The department also plans to develop a set of tests that would help taxi operators determine whether the drivers they are hiring have a sufficient command of spoken Russian and can find their way through the city.
The proposals further stipulate that only cars that comply with Euro-2 environmental standards and are equipped with a meter would be permitted to operate as taxis.
Currently the Moscow taxi market is clearly divided between a legitimate segment, represented by authorised operators, and thousands of “gypsy” cabbies.
Intra-city travellers often prefer the latter because their fares are noticeably cheaper than those charged by legitimate drivers.
A large part of the unlicensed taxi market is dominated by impoverished drivers from other former Soviet republics. For many of these gypsies, driving a taxi in the capital is a way to send money back home.
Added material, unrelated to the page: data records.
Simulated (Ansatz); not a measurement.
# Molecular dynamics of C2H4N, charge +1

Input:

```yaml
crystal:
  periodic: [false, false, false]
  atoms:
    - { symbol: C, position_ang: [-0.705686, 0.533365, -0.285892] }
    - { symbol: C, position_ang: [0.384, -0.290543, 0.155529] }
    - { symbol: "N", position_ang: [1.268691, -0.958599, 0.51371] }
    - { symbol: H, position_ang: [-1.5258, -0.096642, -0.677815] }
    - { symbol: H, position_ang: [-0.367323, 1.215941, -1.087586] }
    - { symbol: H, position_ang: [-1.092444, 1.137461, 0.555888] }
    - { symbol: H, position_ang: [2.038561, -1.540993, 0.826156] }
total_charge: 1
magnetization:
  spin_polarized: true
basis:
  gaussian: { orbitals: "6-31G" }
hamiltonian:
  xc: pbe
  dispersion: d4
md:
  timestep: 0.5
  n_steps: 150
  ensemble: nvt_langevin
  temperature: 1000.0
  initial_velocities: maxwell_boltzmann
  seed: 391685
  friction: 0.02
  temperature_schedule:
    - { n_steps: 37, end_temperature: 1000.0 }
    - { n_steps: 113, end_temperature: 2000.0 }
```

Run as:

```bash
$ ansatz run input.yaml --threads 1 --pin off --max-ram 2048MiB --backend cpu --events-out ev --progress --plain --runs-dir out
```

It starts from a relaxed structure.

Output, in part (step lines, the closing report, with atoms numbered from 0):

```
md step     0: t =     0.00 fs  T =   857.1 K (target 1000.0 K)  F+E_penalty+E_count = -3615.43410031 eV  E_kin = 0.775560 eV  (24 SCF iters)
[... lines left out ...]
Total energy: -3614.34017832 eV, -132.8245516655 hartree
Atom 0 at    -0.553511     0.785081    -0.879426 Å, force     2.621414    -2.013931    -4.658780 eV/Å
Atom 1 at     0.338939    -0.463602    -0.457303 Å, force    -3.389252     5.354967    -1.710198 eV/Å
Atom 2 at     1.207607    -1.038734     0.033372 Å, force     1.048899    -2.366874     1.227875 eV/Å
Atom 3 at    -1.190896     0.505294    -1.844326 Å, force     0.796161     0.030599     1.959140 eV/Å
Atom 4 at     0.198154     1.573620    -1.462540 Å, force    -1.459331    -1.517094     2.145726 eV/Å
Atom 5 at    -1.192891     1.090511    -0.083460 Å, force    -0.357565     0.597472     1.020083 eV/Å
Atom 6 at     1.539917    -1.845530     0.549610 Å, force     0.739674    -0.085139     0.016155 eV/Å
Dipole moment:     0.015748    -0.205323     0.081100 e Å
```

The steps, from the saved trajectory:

A spokesperson for the city’s Transport and Communications Department told The Moscow News that the proposals are currently being examined by the department’s experts, after which a working document along with amendments will be sent to the city government’s legal department.
The city representative was unable to give a time-frame for the proposals to come into effect.
Licensing grey area
The biggest obstacle in the way of bringing order to the city’s taxi operation, according to the Moscow government, is that under a federal law enacted in 2005, taxi operation is no longer subject to mandatory licensing.
It is not clear, moreover, how the proposed measures would work in a situation when taxi drivers don’t have to apply for licenses.
Similarly, experts are sceptical about the Moscow government’s proposed steps.
“The taxi business is currently developing very chaotically,” Sergei Kanayev, head of the Moscow office of the Russian Car Owners’ Federation, told The Moscow News.
“On the one hand, the existing situation is good for passengers because they have frequent opportunities to catch cheap rides around the city; on the other hand, actual taxi operation is totally disorganized.
“The Moscow government’s proposals are far from what needs to be done,” Kanayev went on to say. “There is a need for real rules of the game that would turn [taxi operation] into a real business.
Today it is not a business, but a free-floating market. And ideas about language tests for taxi drivers and testing for their knowledge of the city should come from not the city government, but from employers.
Taxi companies should be made interested in hiring the right people as taxi drivers,” he concluded.